Not unlike the Muslim communities
in India, Christians in the country are also victim to a persistent questioning
of their patriotism. While this suspicion of Christian groups has been a fact
since the formation of the Indian state in 1947, this issue has gained in
dimension with the election to power of the Modi government which has not only
emboldened Hindu nationalist groups to dismiss all actions and ideas that fail
to conform to the aims of Hindu nationalist groups as unpatriotic but has in
fact led to increasing anti-Catholic violence perpetrated by these groups in
various parts of India, but especially in Central India. It seems that this
crisis facing Christians in India was very much on the mind of Cardinal Oswald
Gracias when speaking at the conference of Latin rite bishops held in Bangalore
in February this year, he reportedly
said, “The Catholic Church needs our nation, and India needs the Church. We
will be discussing our role as Indian Christians and asking our people, [sic] also
to become better Indian Christians. This is the call of today to be fully
Indian fully Christian”.
While appreciative of the
delicate position that the Catholic hierarchy in India finds itself in, the Cardinal’s
position will only drag us in deeper into the mess that contemporary India is
devolving into. In making statements such as that of the Cardinal, the bishops
are making a profound analytical mistake, not dissimilar to that made by the
European Jews from the mid-eighteenth century onwards. Assuming that it was
their external difference from Christian Europeans that was the reason for
anti-semitic hostility, sections of the Jews began to give up their distinctive
dress, customs, and sometimes religion, to try and fit, or assimilate,
into the mainstream. As the tragic consequences of the World War II
demonstrate, this did not stop them from being demonized across Europe, and
eventually meeting their end largely through the efforts of Nazi Germany. A
similar mistake by the Catholic leadership in India could have serious
consequences for Christians across the country.
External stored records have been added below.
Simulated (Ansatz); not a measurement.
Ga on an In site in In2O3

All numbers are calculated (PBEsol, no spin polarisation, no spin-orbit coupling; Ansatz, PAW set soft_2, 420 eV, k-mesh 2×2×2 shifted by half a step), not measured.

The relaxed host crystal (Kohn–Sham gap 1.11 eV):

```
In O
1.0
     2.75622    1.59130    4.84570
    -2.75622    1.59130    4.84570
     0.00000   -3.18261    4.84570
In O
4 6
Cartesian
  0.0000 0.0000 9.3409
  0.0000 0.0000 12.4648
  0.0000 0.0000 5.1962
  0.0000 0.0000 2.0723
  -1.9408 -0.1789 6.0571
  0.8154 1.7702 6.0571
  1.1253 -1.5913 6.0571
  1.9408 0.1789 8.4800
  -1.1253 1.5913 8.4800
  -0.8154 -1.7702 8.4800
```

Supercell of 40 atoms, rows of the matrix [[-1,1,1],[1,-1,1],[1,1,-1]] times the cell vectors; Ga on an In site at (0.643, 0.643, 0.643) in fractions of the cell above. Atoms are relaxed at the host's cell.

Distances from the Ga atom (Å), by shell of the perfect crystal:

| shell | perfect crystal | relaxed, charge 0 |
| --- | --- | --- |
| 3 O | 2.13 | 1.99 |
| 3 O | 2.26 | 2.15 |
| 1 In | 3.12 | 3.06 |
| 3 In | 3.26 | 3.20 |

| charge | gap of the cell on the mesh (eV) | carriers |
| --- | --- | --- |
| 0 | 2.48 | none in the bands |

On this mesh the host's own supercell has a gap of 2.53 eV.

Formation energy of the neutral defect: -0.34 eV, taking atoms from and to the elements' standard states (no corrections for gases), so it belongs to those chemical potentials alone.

The call to “be fully Indian
fully Christian” offers two suggestions. First, that Indian Christians are not
as yet fully Indian, and secondly, that it is possible to identify what it
means to be fully Indian, and then meet those goals. The first suggestion in
fact plays directly into the hands of Hindu nationalists of all shades, who
suggest either explicitly or subtly that, given Christianity’s foreign origins,
Christians in India are not authentically Indian. That this claim is recognized
by Christians themselves can be seen in a variety of cultural interventions
that purport to be forms of inculturation. In this context it is worth bearing
in mind that the attempt to become
"Hindu-Christian" by some theologians, is in fact identical to
the requirement that the RSS places on all Muslims and Christians in India -
that they be Hindu-Muslims and Hindu-Christians, positing Hinduism (understood
exclusively in its upper-caste brahmanical forms) as the base culture of India.
It is the second suggestion that
requires more work to deal with. The recommendation that Catholics in India
should be more Indian and more Christian, seems to suggest that Indian-ness is
capable of being objectively determined. This is not a sound appreciation of
reality. There is a mountain of scientific research that points to the fact
that the unspoken ideal subject of Indian nationalism is the upper-caste
(North) Indian Hindu male. Such research points out how even Jawaharlal Nehru’s
writings demonstrate an unconscious bias of Hindu-ness as the underlying theme
of Indian-ness. It is these men,
regardless of whether they are Hindu nationalists, or secular Hindus, who
define, and have been defining, what Indian-ness means. Bluntly put, given that
Christians in India are not in the position of defining what Indian-ness means,
there is simply no way in which we will ever be able to approximate the ideals
of Indian-ness set by Indian nationalists of any hue.
What killed the Jews of Europe is
similar to what threatens all non-Hindu communities in India today, the growth
of nationalism. The problem with most popular analyses of nationalism is that they
do not recognize the difference between the concepts of the nation, and the
state. These are two distinct concepts that have been clubbed together. The
distinction between the two is perhaps best captured in Hannah Arendt’s pithy
observation of “the conquest of the state by the nation”. In her perspective nationalism transformed the
modern state, from an organ which would execute the rule of law for all its
citizens and residents, into the nation-state, an instrument of the nation
alone. Modern nationalism is inherently a divisive force, identifying religion,
ethnicity, or language as the basis of the nation, and in this process
inevitably excluding groups within the state, or creating hatred of those
without. In this context it is worth noting that social groups do not naturally
exist as minorities; they are actively
created, or minoritized through
conscious exclusion. That this exclusion is an inevitable aspect of nationalism
is made obvious in the fact that the only way secular liberal nationalisms
across the world can think of the relationship with minority groups is that of
“tolerance”. Not love, but tolerance.
In many ways, nationalism is a theology,
which articulates a mystical relationship between the national-citizen and the
nation constructed as deity. It is when we recognize the theological nature of
modern nationalism, and the nation-state that perhaps we will become aware that
there cannot be a compromise between nationalism and the Christian calling. In
this context, Archbishop Macwan was right in the phrasing of the
pastoral letter for which he was pilloried. Catholics have a religious
obligation to ensure that nationalists do not take over the state.
Fortunately Catholics in India are not called to make a dramatic choice. The Christian call to universalism, one that recognizes neither Jew nor Gentile (Gal 3:28), can ensure that Christians are more than able to participate to the benefit of the state, but refuse to cooperate in the sectarian projects of contemporary nationalism. There is of course no need for Catholic leadership in India to actively proclaim a refusal to participate in nationalist projects, this would be a fool-hardy venture in the current climate. But there is similarly no need for us to contribute to nationalist rhetoric by asking that we become “more Indian”. Our call is to be more Christian, loving all without distinction.